The motor 110 rotates the motor shaft 111 on the basis of the control command from the control circuit 151, and controls the rotation angle of the motor shaft 111 on the basis of the control command from the control circuit 151. As described above, the motor 110 is not a brushed motor that rotates a rotor by switching the direction of the magnetic pole of the rotor with a physical switch, but is a brushless motor that rotates the rotor by switching the magnetic field generated from a stator with an electronic switch. That is, the internal information of the motor 110 used to drive the motor 110 is information used when the magnetic field generated in the motor 110 is switched by an electronic switch.
For example, in the brushless motor, the magnetic field generated in the motor 110 is detected using a Hall sensor, and the magnetic field generated from the stator is switched on the basis of the detected magnetic field. More specifically, in the brushless motor, three Hall sensors are provided inside, the angle of the rotor is detected according to a combination of the magnetic fields detected by the three respective Hall sensors, and the magnetic field generated from the stator is switched according to the angle of the rotor. With this configuration, the brushless motor can rotate the rotor both clockwise and counterclockwise.
In such a case, the internal information of the motor 110 is information regarding the magnetic field generated inside the motor 110. For example, the internal information of the motor 110 is sensing information of a magnetic field generated inside the motor 110 detected by a magnetic sensor (for example, a Hall sensor) provided inside the motor 110. In addition, as another example, the internal information of the motor 110 is sensing information of a current sensor that detects a current flowing through a stator that generates a magnetic field in the motor 110.
The actuator device 100 estimates the angle of the motor shaft 111 before input to the gearbox 120 on the basis of the internal information of the motor 110 described above, and uses the estimated angle of the motor shaft 111 for feedback generation by the feedback circuit 140. Note that since the estimated angle of the motor shaft 111 is a rotation angle derived from the information regarding the electric control of the motor 110, it is also referred to as an electrical angle.

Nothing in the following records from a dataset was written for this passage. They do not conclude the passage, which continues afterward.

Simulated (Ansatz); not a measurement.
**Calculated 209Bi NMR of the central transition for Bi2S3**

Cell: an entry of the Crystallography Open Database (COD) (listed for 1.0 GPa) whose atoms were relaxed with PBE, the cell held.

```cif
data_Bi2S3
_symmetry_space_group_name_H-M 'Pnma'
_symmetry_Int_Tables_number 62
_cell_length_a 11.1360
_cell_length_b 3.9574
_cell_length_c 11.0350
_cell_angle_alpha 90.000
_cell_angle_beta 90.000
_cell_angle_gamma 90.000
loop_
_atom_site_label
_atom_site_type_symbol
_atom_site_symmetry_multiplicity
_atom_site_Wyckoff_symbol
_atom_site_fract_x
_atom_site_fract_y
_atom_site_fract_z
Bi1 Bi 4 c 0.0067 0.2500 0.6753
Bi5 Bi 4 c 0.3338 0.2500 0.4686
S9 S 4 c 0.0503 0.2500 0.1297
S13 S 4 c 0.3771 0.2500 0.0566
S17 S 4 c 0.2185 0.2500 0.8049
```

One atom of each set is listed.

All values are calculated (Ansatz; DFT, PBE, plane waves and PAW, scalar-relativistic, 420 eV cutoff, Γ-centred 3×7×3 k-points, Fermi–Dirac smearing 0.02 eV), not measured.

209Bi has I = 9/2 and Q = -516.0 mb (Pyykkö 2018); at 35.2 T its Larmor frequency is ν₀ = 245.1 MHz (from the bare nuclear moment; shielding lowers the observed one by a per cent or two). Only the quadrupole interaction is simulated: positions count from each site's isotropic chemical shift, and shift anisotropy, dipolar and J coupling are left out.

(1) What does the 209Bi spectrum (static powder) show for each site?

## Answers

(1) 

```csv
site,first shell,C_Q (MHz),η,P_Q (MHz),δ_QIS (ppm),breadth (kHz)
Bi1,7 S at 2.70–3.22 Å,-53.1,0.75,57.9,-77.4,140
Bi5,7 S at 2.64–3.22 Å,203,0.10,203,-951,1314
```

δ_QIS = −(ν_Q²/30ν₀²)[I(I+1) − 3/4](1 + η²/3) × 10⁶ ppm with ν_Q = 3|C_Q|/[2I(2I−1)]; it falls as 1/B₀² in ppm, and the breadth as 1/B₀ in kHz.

The gearbox 120 mechanically decelerates or accelerates the torque input from the motor shaft 111, and outputs the decelerated or accelerated torque to the output shaft 121. The gearbox 120 may decelerate or accelerate the torque using, for example, mechanical elements having teeth in mesh such as gears, bevel gears, worm gears, and sprockets.
However, in the gearbox 120, an angular error occurs between the input motor shaft 111 and the output shaft 121 due to the backlash of meshing with the motor shaft 111 or the backlash of meshing inside the gearbox 120. The actuator device 100 can control the rotation angle of the output shaft 121 with higher accuracy by deriving an angle error between the motor shaft 111 and the output shaft 121 by the feedback circuit 140 and feeding the angle error back to the control of the motor 110.
The angle sensor 130 detects a rotation angle of the output shaft 121 of the gearbox 120. The angle sensor 130 may be, for example, an encoder, a potentiometer, a tunnel magneto resistance (TMR) sensor, or the like capable of detecting a rotation angle or a rotational movement amount of the output shaft 121. Note that the angle sensor 130 is not limited to the above sensor as long as it can detect the rotation angle of the output shaft 121 of the gearbox 120, and may be another sensor.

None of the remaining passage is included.